NFL legend Mike Ditka against kneeling during national anthem: 'Get the hell out of the country'

CINCINNATI — NFL legend Mike Ditka made it clear that he disagrees with any athlete that kneels for the national anthem. 

The Hall of Famer is the chairman of the Extreme Football League — a women's tackle football organization. 

Ditka, 80, said he would oppose any athletes in the X League that decided to kneel during the national anthem.  

“If you can’t respect our national anthem, get the hell out of the country,” Ditka said in a video interview with TMZ Sports. “That’s the way I feel. Of course, I’m old-fashioned. I’m only going to say what I feel.”

He made it clear that these are his personal beliefs and that he doesn't have the power to change the league policy. 

"You don't protest against the flag and you don't protest against this country who's given you the opportunities to make a living playing a sport that you never thought would happen," Ditka said. "So, I don't want to hear all the crap."
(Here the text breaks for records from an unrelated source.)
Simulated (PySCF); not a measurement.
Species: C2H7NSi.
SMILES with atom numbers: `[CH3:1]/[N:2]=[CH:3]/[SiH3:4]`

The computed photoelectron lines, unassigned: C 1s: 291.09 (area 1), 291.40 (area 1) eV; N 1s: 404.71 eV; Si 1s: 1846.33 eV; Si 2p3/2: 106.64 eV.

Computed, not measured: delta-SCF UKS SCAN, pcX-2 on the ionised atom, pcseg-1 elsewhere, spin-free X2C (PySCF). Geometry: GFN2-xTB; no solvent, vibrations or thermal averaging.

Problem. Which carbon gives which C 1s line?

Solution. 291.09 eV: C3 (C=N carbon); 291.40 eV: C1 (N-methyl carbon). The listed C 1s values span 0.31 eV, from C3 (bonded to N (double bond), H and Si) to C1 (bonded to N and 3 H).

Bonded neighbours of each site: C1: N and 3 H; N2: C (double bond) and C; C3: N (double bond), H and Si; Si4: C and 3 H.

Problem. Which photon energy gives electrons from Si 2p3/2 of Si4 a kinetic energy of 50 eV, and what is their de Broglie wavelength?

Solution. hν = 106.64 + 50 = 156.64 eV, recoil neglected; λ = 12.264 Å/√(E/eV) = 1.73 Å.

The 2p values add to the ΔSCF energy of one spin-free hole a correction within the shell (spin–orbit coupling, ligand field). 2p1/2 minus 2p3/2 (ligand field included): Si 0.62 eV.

The X League was originally founded as the Lingerie Football League, before it became the Legends Football League in 2009. They have teams in Los Angeles, Austin, Denver, Seattle, Chicago, Atlanta, Kansas City and Omaha.

Ditka was a six-time All-Pro tight end. As a head coach, he helped the Bears become arguably the greatest defense in all-time en route to a Super Bowl VI victory.

In 1988, he became the first tight end induced into the Pro Football Hall of Fame. 

Ditka also infamously offered the Bengals his entire draft class in 1999 and multiple picks the following year in an attempt to trade up for running back Ricky Williams. The Bengals didn't take the deal and selected quarterback Akili Smith with the No. 3 pick, who ended up being one of the biggest draft busts in team history. 

Ditka ultimately landed Williams in a trade that send eight draft selections, including two first-round picks to Washington for the No. 5 pick in the 1999 NFL Draft.